A Brief Introduction to Cloud Native Approaches for Big Data Analysis

March 20, 2023

Monitoring technologies (e.g., satellites, smart phones, acoustic recorders) are creating vast amounts of data about our earth every day. These data hold promise to provide global insights on everything from biodiversity patterns to vegetation change at increasingly fine spatial and temporal resolution. Leveraging this information often requires us to work with data that is too big to fit in our computer's "working memory" (RAM) or even to download to our computer's hard drive. Some data - like high resolution remote sensing imagery - might be too large to download even when we have access to big compute infrastructure.

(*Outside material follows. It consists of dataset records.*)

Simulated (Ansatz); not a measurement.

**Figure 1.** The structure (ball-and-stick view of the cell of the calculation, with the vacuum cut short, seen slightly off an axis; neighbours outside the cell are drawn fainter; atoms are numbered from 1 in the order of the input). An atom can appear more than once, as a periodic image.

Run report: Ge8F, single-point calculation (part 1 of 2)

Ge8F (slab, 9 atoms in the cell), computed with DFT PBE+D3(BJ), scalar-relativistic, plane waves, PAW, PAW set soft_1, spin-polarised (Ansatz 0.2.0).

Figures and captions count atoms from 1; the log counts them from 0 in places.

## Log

In this post, I will walk through some tools, terms, and examples to get started with cloud native workflows. Cloud native workflows allow us to remotely access and query large data from online resources or web services (i.e., the “cloud”), all while skipping the need to download large files. We'll touch on a couple common data storage types (e.g., Parquet files), cataloging structures (e.g., S3) and tools (e.g., Apache Arrow and Vsicurl) to query these online data. We'll focus on an example of accessing big tabular data but will also touch on spatial data. I’ll be sharing resources along the way for deeper dives on each of the topics and tools.

Example code will be provided in R and case studies focused on environmental data, but these concepts are not specific to a programming language or research domain. I hope that this post provides a starting point for anyone interested in working with big data using cloud native approaches!

Tabular data: Querying files from cloud storage with Apache Arrow

Example: Plotting billions of biodiversity observations through time

The Global Biodiversity Information Facility (GBIF) synthesizes biodiversity data derived from a variety of sources, ranging from museum specimens to smartphone photos recorded on participatory science platforms. The database includes over a billion species occurrence records - probably not too big to download onto your machine's hard drive, but likely too big to read into your working memory. Downloading the whole database and then figuring out how to work with it is truly a hassle (you can trust me on that, or you can try it yourself!), so we will walk through a cloud native approach to collect and download only the information we need from this database.

Step 1. Finding and accessing the data 

There are snapshots (i.e., versions) of the entire GBIF database on Amazon Web Services (AWS) S3. You check them out and pick a version here. A lot of data is stored on AWS or other S3 compatible platforms (not just observation records of plants and animals), so the following workflow is not specific to GBIF.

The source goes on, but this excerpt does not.